Decomposition of outcome differentials after nonlinear models

Syntax

gdecomp groupvar [, options ] : estimation_command

where

groupvar specifies a binary (numeric) variable identifying the two
groups;

estimation_command (see help estcom) should begin with the logit,
logistit, logistit, probit, poisson, or nbreg;

options are
dxweight(high|low) reverse eform level(#) noheader nocoef
dummies(varlist_1 [\ varlist_2 ..])

Description

gdecomp implements a generalized Blinder-Oaxaca decomposition which
applies to categorical and count outcomes (and parallel to this, to
nonlinear regression models). First, estimation_command is estimated in
the two groups of groupvar. Then the observed difference in the dependent
variable of estimation_command between the groups defined by groupvar is
decomposed into three parts: (1) a part due to differences in endowments
(labeled by E), and (2) a part due to differences in marginal effects and
finally (3) a part due to difference in baseline predictions or constants
(labeled by U).  See the Methods and formulas section below.

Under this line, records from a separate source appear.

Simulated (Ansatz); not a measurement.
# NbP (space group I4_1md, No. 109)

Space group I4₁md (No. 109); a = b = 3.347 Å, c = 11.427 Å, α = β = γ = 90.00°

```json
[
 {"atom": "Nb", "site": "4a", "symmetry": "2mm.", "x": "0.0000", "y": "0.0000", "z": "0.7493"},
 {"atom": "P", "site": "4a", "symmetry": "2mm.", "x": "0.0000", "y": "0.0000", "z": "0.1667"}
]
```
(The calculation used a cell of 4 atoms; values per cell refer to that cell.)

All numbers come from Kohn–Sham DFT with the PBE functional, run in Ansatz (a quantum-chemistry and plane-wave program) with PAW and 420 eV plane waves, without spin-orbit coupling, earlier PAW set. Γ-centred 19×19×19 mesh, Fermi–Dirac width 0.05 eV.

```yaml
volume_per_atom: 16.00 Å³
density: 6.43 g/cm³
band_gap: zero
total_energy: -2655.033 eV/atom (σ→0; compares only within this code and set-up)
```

Typed without arguments, gdecomp replays the estimation results.  gdecomp
shares all features of estimation commands; see help estcom for details.

carrying out Blinder-Oaxaca decompositions at the bottom of this help
file.

Options

dxweight(high|low) affects the calculation of the endowment effect.  If
dxweight(high) is specified then differences in endowments are
evaluated at the high-outcome regression line. If dxweight(low) is
specified then differences in endowments are weighted with the
marginal effects from the low-outome group.  The default is
dxweight(high).

reverse tells gdecomp that the group with the lower average of the
outcome variable should be treated as the high-outcome group. By
default, gdecomp defines the low-outcome group to be the group with
the largest observed mean of the outcome variable. The default
behavior generalizes the idea that average earnings are higher in the
high-outcome group. The reverse option makes sense and should be used
only if high value of the outcome variable indicate outcomes that are
"negatively" valued (or, outcomes decreasing subjective utility). Do
not use this option if large categories of the outcome variable
record high salaries or being in the labor force; use this option if
large categories of the outcome variable record being unemployed.

eform tells gdecomp that the dependent variable is the natural logarithm
of the outcome variable, so that correct marginal effects (changes in
the exponential of the linear prediction) can be calculated.  This
option is useful if the dependent variable is the logarithm of wage.
Warning: with this option, you do not request the results to be
displayed in exponentiated form.

level(#) specifies the confidence level, in percent terms, for the
confidence intervals of the computed statistics; see help level.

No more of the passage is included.